JEP: https://bugs.openjdk.java.net/browse/JDK-8203832

Fri Jun 1 03:01:11 UTC 2018

Hi, Tobias

    Thanks for your review/questions. First I would introduce some
background of JWarmup application on use scenario  and how we implement the
interaction between application and scheduling (dispatch system, DS).

    The load of each application is controlled by DS. The profiling data is
collected against real input data (so it mostly matches the application run
in production environments, thus reduce the deoptimization chance). When
run with profiling data, application gets notification from DS when
compiling should start, application then calls API to notify JVM the hot
methods recorded in file can be compiled,  after the compilations, a
message sent out to DS so DS will dispatch load into this application.

     Now answer your questions:

      Here are some questions more detailed questions:

- How is it implemented? Is it based on the replay compilation framework?

A: No, it does not base on replay compilation framework. The data structure
for recording profile is newly designed.

- How do you handle dynamically generated code (for example, lambda forms)?

A: Not handled for any dynamically generated methods. Since name are
generated different some time for different runs.

- What information is stored/re-used and which profile is cached?

A: class/method/init order/bci method data etc..

- Does it work for C1 and C2?

A: C2 only, can make it work on C1.

- How is the tiered compilation policy affected?

A: Currently disabled.

- When do we compile (if method is first used or are there still
thresholds)?

A: see introduction above. No check for threshhold when compiling.

- How do you avoid overloading the compile queue?

A: In real application run, we did not find compile queue overloaded. This
also can be controlled since we know how many compiler threads configured,
and the size of recorded methods.

- Is re-profiling/re-compilation supported?

A: No. This answer also see answer for below question.

- What if a method is deoptimized? Is the cached profile update and re-used?

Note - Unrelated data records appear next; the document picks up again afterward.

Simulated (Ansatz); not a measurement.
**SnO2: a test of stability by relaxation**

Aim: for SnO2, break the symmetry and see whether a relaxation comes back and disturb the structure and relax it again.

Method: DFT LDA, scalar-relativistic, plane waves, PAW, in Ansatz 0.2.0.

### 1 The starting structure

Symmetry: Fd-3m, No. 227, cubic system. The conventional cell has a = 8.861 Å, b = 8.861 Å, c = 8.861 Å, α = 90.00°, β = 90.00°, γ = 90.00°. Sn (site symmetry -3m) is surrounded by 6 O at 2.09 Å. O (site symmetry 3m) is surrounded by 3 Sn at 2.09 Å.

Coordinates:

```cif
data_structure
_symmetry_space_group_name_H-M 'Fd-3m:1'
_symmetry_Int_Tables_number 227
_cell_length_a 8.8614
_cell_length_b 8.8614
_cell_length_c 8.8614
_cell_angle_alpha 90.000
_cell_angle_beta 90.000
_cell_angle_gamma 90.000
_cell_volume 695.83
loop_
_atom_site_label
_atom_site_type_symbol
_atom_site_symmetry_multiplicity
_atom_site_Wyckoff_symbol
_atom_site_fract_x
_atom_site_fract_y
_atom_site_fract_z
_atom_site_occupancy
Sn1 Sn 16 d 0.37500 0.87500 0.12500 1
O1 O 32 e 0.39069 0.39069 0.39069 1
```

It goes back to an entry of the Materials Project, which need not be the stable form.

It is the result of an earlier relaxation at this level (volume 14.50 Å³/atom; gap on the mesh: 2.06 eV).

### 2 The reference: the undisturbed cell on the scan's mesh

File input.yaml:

 A: During run with pre-compiled methods, deoptimization is only seen with
null-check elimination so it is not eliminated. The profile data is not
updated and re-used. That is, after deoptimized, it starts from interpreter
mode like freshly loaded.

Thanks

Yumin

On Wed, May 30, 2018 at 11:38 PM, Tobias Hartmann <
tobias.hartmann at oracle.com> wrote:

> Hi Yumin,
>
> This reminds me of a project we did for a student's bachelor thesis in
> 2015:
> https://github.com/mohlerm/hotspot/blob/master/report/
> profile_caching_mohlerm.pdf
>
> We also published a paper on that topic:
> https://dl.acm.org/citation.cfm?id=3132210
>
> Thanks for submitting the JEP, very interesting! Here are the things we've
> learned from the "cached
> profiles" project, maybe you can correct this from your experience with
> JWarmup:
> - Startup: We were seeing great improvements for some benchmarks but also
> large regressions for
> others. Problems like the overhead of reading the profiles, overloading
> the compile queue and
> increased compile time due to more optimizations affect the startup time.
> - Peak performance: Using profile information from a previous run might
> cause significant
> performance regressions in early stages of the execution. This is because
> a "late" profile is
> usually also the one with the fewest optimistic assumptions. For example,
> the latest profile from a
> previous run might have been updated right when the application was about
> to shut down. If this
> triggered class loading or has other side effects, we might not be able to
> inline some methods or
> perform other optimistic optimizations. Using this profile right from the
> beginning in a subsequent
> run limits peak performance significantly.
>
> Here are some questions more detailed questions:
> - How is it implemented? Is it based on the replay compilation framework?
> - How do you handle dynamically generated code (for example, lambda forms)?
> - What information is stored/re-used and which profile is cached?
> - Does it work for C1 and C2?
> - How is the tiered compilation policy affected?
> - When do we compile (if method is first used or are there still
> thresholds)?
> - How do you avoid overloading the compile queue?
> - Is re-profiling/re-compilation supported?
> - What if a method is deoptimized? Is the cached profile update and
> re-used?
>
> Best regards,
> Tobias
>
> On 29.05.2018 06:09, yumin qi wrote:
> > Hi， Experts
> >
> >   This is a newly filed JEP (JWarmup) for working on resolving java
> > performance issue caused by both application load peaking up and JIT
> > threads compiling java hot methods happen at same time.
> >
> >   https://bugs.openjdk.java.net/browse/JDK-8203832
> >
> >    For a large java application, the load comes in short period of time,
> > like the 'Single Day' sale on Alibaba's e-commerce application, this
> > massive load comes in and makes many java methods ready for JIT
> compilation
> > to convert them into native methods. The compiler threads will kick in to
> > do the complication work and take system resource from  mutator java
> > threads which are busy on processing requests thus lead to peak time
> > performance degradation.
> >
> >    The JWarmup technique was proposed to avoid such issue by precompiling
> > the hot methods at application startup and it has been successfully
> applied
> > to Alibaba's e-commerce applications. We would like to contribute it to
> > OpenJDK and wish it can help  java developers overcome the same issue.
> >
> >    Please review and give your feedback.
> >
> >   Thanks
> >   Yumin
> >
> >    (Alibaba Group Inc)
> >
>